On Fri, Jun 18, 2004 at 09:59:16PM +0100, Tony Duell wrote:
I don't
know the one he's talking about but the most popular one all over
the web (and the one that i've got lying around from my old mail server)
just has 10 LEDs driven directly from the port with a common resistor.
If that's how they did it, then it's a lot more reasonable.
That works fine for showing load on a single CPU. The circuit I saw that
emulated the BeBox double-bargraph is coming back to me now - *two* 4-bit
resistor-ladder D-As and a bargraph generator chip for each, tune to give
you some combination of 0-15 or 0-16 or 1-16 LEDs per channel (I haven't
seen a real BeBox up close, so I'm not sure how they look when they are
showing 'idle').
It's a harder circuit to make by hand than the simple 8 or 10-LED one
that's easy to find, but when you get it working, it _is_ more impressive.

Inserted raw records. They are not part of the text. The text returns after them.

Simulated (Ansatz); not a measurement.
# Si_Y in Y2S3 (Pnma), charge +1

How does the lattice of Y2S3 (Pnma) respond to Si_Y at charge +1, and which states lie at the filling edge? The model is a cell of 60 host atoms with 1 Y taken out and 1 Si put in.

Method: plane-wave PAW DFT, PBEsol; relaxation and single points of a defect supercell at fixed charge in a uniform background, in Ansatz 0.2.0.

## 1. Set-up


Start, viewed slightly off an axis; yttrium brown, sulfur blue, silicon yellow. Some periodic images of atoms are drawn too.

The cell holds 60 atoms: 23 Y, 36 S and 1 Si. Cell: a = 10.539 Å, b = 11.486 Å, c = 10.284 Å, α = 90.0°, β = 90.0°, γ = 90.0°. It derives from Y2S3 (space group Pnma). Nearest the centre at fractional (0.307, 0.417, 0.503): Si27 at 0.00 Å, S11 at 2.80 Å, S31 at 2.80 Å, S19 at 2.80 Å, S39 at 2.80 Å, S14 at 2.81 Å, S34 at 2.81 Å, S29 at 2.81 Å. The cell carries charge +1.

Besides... for a simple load meter, there's no reason to be able to
individually address the dots - the LED bargraph chip is the right tool
for the job. What I can't remember is what the common part number is
(it's something like LM3xxx).
And I'd probably add a buffer chip (something like
an 'LS540 or 'LS541,
whichever allowed me use it as a current sinking stage (LED + resistor
returned to the +5V line). Most printer ports can supply the current
needed be LEDs, but I'd not want to risk it, if that port was part of a
difficult-to-find multi-IO chip on the motherboard. For PCs like mine,
where the printer ports are all built from TTL on add-on cards, and where
I have schematics anyway, I'd just connect the LEDs directly to the port.
I'd recommend a buffer chip, too - I tried adapting one of the bargraph
designs to run an analog panel meter, but only my desktop could source
enough current (TTL ISA parallel-port card)... my laptop couldn't budge
the needle.
I gotta say that an analog load meter is pretty cool.